HALB and Tiferet merge to benefit Jewish education


An esteemed and influential force in Jewish education will be uniting with a new and different idea of learning this coming school year.

The goal of modernizing Jewish education to increase learning and decrease costs galvanized a group of Five Towns parents to form Tiferet Academy. It was to start with grades K and 1 under a plan known as blended learning. Beginning in the fall of 2013, the Hebrew Academy of Long Beach (HALB) will be absorbing Tiferet Academy into its student body, incorporating its principles of blended learning into the curriculum of HALB’s 1700-student campuses.

Tiferet Academy’s founding was heralded in early Fall 2012 as a lower tuition school that would provide a typical class with varied learning opportunities, dividing the class into three groups, rotating through three different modes of instruction. One group would be led by a teacher, another group would work on activities supervised by an assistant and a third group would be involved in online instruction. This method was found to increase the students’ abilities and growth in learning.

“Tiferet decided that instead of opening as an independent school they would change or improve HALB instead,” explained Jeff Kiderman, the Executive Director of the Affordable Jewish Education Project (AJE). “When HALB and Tiferet decided to merge we supported them and we are now supporting the integrated program in HALB, to try to adopt blended learning techniques as an affordability tool.”

AJE was founded at the end of 2011, noted Kiderman. The organization started with Mark Nordlicht, AJE’s lay leader. “The goal of AJE is high quality affordable Jewish education available to every Jewish child,” Kiderman said. They are attempting to customize the curriculum for each child, targeting each child’s individual needs and yet save on costs with this method.

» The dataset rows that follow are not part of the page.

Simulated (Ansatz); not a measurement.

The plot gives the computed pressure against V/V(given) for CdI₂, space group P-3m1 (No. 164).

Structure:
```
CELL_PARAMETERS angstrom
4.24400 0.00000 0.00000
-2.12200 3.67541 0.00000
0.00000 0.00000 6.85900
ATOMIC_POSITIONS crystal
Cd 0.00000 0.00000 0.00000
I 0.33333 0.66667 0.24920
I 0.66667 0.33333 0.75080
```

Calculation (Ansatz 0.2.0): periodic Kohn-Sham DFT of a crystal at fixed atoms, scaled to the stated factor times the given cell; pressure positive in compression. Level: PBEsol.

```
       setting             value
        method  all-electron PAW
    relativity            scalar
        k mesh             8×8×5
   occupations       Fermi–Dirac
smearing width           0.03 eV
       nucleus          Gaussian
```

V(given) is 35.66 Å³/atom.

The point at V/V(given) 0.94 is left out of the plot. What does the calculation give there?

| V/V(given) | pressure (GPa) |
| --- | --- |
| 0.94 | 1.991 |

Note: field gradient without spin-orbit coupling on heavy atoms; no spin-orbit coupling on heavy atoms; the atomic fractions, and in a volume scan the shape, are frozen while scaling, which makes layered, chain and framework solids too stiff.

“Depending on the school,” noted Kiderman, instituting the program “can require upfront investments of hardware, infrastructure, training. New schools are not fundamentally non-blended learning” since many already include computer based learning. ‘Starting a new school takes tremendous effort, tremendous resources. If the same goal can be accomplished with an existing structure, it makes a lot of sense. HALB bought into the same mission; with a school of that size, if the leadership is on board and wants to pursue it, there is no need to start a school from scratch.”

There have been a lot of inquiries, said Kiderman, with schools asking “can you work with us. We want to choose based on which schools are best suited and willing and able. The BOLD (Blended & Online Leraning in Day Schools) program launched a national search to find schools to embark on this journey.” The hope is to “take the mission of AJE and Tiferet and launch it into the environment where” it would present “a tremendous opportunity to have a tremendous impact and potential.”

“We decided to join with Tiferet and the AJE because we believe that we have similar objectives in terms of incorporating educational technology into our programming,” said Lance Hirt, president of HALB. “We have been working on many initiatives geared toward delivering an outstanding academic program and have found that technology will play an increasingly central role in that over time. In addition, we believe that over the longer time frame, technology may allow us to better manage the overall educational expense as well. The more time that we spent with the AJE/Tiferet leadership, the more convinced we became that they would be able to be much more effective working within the walls of an existing school with some 1700 students rather than starting from scratch with one or two classes. We also became convinced that we share the same vision and objectives for what technology can do to enhance the educational process. We are very much aligned in our thinking and are excited to work together. Rabbi Avromie Sacks will continue to be employed by the AJE but will be spending his time rolling out blended learning programs at HALB. We are very excited to have Rabbi Sacks working in partnership with HALB in this effort.

“We are not yet sure how many kids will be joining from Tiferet. We hope that they all decide to join us at HALB. Tiferet was planning to open with K and 1st grade. Within HALB, there will not be any separate entity. Everything will be fully integrated. Having said that, we will initially only be rolling out blended learning programs in certain classes. We hope to do more over time.”

As of now, HALB is not sure which classes will have blended learning. Hirt confirmed that K and 1st grade would have blended learning as Tiferet had planned, but since there are a number of classes on each grade level, it is as yet uncertain how many would incorporate blended learning. There is a “decent chance that we will role out some other blended learning pilot programs in other grades as well over the course of the upcoming school year,” said Hirt. He pointed out that they will begin use of the techniques with secular courses, expecting to use it eventually for Jewish studies, as well.

HALB, with branches in Long Beach, Woodmere and Hewlett Bay Park, has been providing an education steeped in halachic Judaism, in Torah and its Oral tradition, religious Zionism, scholastic achievement and personal growth to students for over 40 years.